Wednesday's Wall Street Journal described the new delays in its 787 Dreamliner. I last wrote about this continuing problem here, last April.
Interestingly, nowhere in Wednesday's article was any mention of Boeing's CEO, Jim McNerney. Yet, this latest setback seems to continue the company's woeful failures of management in its most visible, bet-the-company project.
You'd think McNerney would be at least addressing it personally, if not in public. As I noted in the earlier post, McNerney hasn't exactly left a trail of successes in his prior positions. And Alan Mulally, although having his hands full at Ford, is probably feeling that his erstwhile senior management is getting its just desserts for passing him over for a guy who never ran something so complex as an airplane maker.
This latest snafu on the Dreamliner involves the improbable widespread use of the wrong special fasteners on dozens of parts fabricated by the many subcontractors for the plane spread around the globe. According to the Journal's article,
"Boeing's Ms. Leach said engineers traced the latest problem to "specifications that weren't specific enough.""
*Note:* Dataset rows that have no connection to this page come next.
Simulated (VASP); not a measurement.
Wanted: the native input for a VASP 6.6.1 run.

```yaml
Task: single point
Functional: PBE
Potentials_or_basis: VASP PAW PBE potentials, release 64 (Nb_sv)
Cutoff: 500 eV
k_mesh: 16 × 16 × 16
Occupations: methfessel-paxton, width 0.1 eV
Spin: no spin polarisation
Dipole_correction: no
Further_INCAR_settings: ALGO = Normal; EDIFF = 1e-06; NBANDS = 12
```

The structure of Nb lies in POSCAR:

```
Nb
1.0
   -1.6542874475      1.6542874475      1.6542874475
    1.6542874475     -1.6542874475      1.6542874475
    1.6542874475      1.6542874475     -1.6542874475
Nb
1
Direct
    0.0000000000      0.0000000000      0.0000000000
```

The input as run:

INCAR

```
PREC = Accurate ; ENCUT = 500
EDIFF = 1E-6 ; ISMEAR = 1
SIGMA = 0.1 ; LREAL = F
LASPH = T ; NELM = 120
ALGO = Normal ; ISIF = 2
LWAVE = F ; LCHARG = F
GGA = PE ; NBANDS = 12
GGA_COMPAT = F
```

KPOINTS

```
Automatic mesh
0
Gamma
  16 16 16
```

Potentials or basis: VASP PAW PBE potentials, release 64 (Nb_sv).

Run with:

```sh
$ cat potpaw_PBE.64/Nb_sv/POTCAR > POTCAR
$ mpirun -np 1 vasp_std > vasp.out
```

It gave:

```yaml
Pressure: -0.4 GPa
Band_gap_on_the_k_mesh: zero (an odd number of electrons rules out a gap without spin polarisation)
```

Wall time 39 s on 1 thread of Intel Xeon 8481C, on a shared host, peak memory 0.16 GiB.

You cannot make this stuff up, can you?
Wouldn't you have guessed that Boeing would have its own quality control employees in a few pilot subcontractor plants to supervise the entire process? This sounds like an overall failure of program management at Boeing. If this process was allowed to continue in this manner for so long, what does that say about the capabilities and effectiveness of Boeing's middle- and senior-management?
Thanks to this latest delay, and the little matter of Boeing's recent strike, the first Dreamliners aren't expected to be ready for delivery until 2010.
Any guesses as to how many more of these delays Boeing can take before McNerney is asked to take the fall for them?